Our culture needs more capacity to “say sorry'“
To most reasonable people, I’d like to believe that Alex Salmond’s assertion that both Nicola Sturgeon and the government’s harassment policy are “out to get him” is obviously nonsensical. Clearly, this is a man who’s had his ego bruised, and who – rather than receiving the telling-off the nine complainants’ case against him represented with grace and learning a lesson or two – is very publicly throwing his toys out of the pram instead. It is an unfortunate, but also supremely obvious strategy.
So why are we giving it so much attention?
Why are we wasting so much emotional energy on his tortuous and highly unlikely pursuit of alleged persecution? Even more astounding: why would we (as the media pundits are currently attempting to do) pin the future of Ms. Sturgeon’s political career on the outcome? Surely the Scottish people’s love of proper bureaucratic process cannot outweigh their common sense? There is something that is both absurd and highly familiar about how this story is unfolding, something which carries with it the sense of a foregone conclusion – which I would very much like to challenge.
“As we change our society, we must face up to the beliefs we have disowned and the actions we have unconsciously perpetuated.”
We humans have the extraordinary ability to compartmentalise our experience, to allow some aspects of ourselves into our conscious awareness, and to push others into the shadows. It is this capacity which has enabled our society to carry out innumerable acts of cruelty and violence (slavery, colonisation and the subjugation of women to name a few) while believing all the while in our moral integrity. As we change our society, we must face up to the beliefs we have disowned and the actions we have unconsciously perpetuated — to dredge them up into our shared attention, as painful as that process may be, so that they lose their power and can be changed.

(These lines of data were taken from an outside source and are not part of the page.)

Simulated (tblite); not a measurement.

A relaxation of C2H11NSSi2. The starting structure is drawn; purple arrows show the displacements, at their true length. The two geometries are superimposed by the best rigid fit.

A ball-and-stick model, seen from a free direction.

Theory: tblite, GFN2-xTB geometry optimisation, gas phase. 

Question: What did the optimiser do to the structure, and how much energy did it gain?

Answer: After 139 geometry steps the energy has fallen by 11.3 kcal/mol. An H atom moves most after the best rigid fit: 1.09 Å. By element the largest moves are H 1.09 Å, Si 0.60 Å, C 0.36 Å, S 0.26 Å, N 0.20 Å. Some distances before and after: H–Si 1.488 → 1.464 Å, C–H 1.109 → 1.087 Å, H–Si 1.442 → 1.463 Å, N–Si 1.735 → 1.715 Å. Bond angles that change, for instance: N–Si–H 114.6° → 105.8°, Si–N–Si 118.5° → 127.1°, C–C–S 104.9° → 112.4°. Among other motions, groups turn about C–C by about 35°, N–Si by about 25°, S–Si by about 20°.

The case against Salmond was an opportunity to do this very thing. Although Salmond won his case, the information that came to light about his conduct (whether or not it constituted a felony in the eyes of the law) told the story of an almost bygone era, in which it was socially permissible – even encouraged – for men to objectify women, and to claim access to their bodies as an expression of power and status. Salmond believed he did nothing wrong, because from the perspective of his culture he only did what was widely sanctioned – if consciously denied.
“A public boundary has been held, a line in the sand drawn”
The fact that a case was held against him sends a message that societal values are changing. It is no longer acceptable for women’s personal sovereignty to be undermined and invaded by those in positions of power. A public boundary has been held, a line in the sand drawn. We are very close to acknowledging an injustice that has been perpetuated in our own hearts and on our own lands for many centuries. And yet change can be a shaky and tender process. The temptation to let it all slip back into the darkness is strong.
How is it possible that it is now not Salmond but Sturgeon who is effectively on trial? This is a classic case of gaslighting: that age-old twist of logic – or perhaps, of consciousness – by which a perpetrator of wrongdoing transforms themselves into the victim, and their accuser into the assailant.
“For this kind of change to take root, however, it must be collectively acknowledged and maturely upheld.”
I cannot allow the new growth I witness towards a more equitable and humane social future in Scotland to be buried and twisted under a flurry of red herrings. What Salmond calls a “conspiracy” I will call by a better name: change. Good change. In a sense, if Salmond thinks he’s being conspired against it’s because it is true. He acted badly, and the laws – and public opinion – are finally catching up. For this kind of change to take root, however, it must be collectively acknowledged and maturely upheld. The First Minister is setting an excellent example in her humanity, sensitivity, and clarity of boundaries in regards to Salmond, and I suggest that we all follow suit.
Let’s not make any more sacrifices on the altar of our collective unconsciousness, shall we?
It’s time to say sorry.
“I think the only person who should apologise for any behaviour on his part which he was asked to do on Friday and failed to do is Alex Salmond."
— Nicola Sturgeon, March 2021
“You talked in quite striking terms about the injury done to you by this whole process, this whole experience, but you made no mention of the considerable distress and misery caused to certain women at the heart of this”.
— Alex Cole-Hamilton, February 2021
“The first step before anybody else can try to come to terms with that is that Alex has to himself show any sort of sign of acknowledging how people feel about how he behaved while he was first minister … “But there are a number of women out there who believe he behaved inappropriately towards them and he has shown, even now, no sense of reflection or contrition, or even an acknowledgement of that.